Heh. Just having baseline performance figures for this hardware also on this thread would be good, so no need to fork it. You've now shown that this device could - if it was working right - drive the wifi to saturation well past 40Mbit - well past 200Mbit and it isn't, due to yet some other problem we have not found yet. On some other bug thread here are people reporting problems with "ax" mode, try ac?
On the ethernet front...
My guess is that the APU2 has 4 hardware queues and you don't have irqbalance installed. (a "tc -s show dev the_lan_network_device" would show mq + 4 instances of fq_codel). In this test two flows landed in one hardware queue, another ended up well mapped to the right cpu, the other less so. tc -s qdisc show on your fedora box will probably also so mqs + fq_codel
A test of the lan ethernet device with just fq_codel on it (tc replace dev the_lan_device) will probably show the downloads achieving parity between each other but not a full gbit.
The icmp induced latency looks to be about right (it's usually ~500us) the induced udp latency of > 5ms surprisingly high. I'd suspect TSO/GRO. Trying cake on the lan interface (without mq but with the gso-split option) - would probably cut that (due to cutting BQL size). There are numerous other subsystems in play like TSQ.
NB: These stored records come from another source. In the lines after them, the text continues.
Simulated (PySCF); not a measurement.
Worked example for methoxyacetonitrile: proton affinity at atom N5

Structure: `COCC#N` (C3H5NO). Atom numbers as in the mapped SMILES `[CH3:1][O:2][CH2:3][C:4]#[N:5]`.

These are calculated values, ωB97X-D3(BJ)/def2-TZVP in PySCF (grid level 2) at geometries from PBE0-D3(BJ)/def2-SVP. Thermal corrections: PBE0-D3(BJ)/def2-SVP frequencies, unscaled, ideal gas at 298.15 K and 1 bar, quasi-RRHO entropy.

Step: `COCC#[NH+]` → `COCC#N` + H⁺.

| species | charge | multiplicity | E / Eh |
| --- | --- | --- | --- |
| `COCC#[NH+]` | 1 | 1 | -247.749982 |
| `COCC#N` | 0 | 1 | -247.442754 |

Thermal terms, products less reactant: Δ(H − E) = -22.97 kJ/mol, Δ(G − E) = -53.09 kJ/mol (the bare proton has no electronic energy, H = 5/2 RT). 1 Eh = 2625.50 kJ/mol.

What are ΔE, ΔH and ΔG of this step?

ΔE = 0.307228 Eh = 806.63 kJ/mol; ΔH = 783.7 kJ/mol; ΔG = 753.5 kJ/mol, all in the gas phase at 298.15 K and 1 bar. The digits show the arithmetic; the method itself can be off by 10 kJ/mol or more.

Trying 4 instances of cake with gso-split on mq would also be intersting.
The world keeps bulking up things on us. So much of linux's development is on really high end boxes and some recent modifications like running more of the stack on rx looked good on machines with large caches but I suspect hurt on everything else.
What does openwrt use for RT_PREEMPT and clock ticks these days?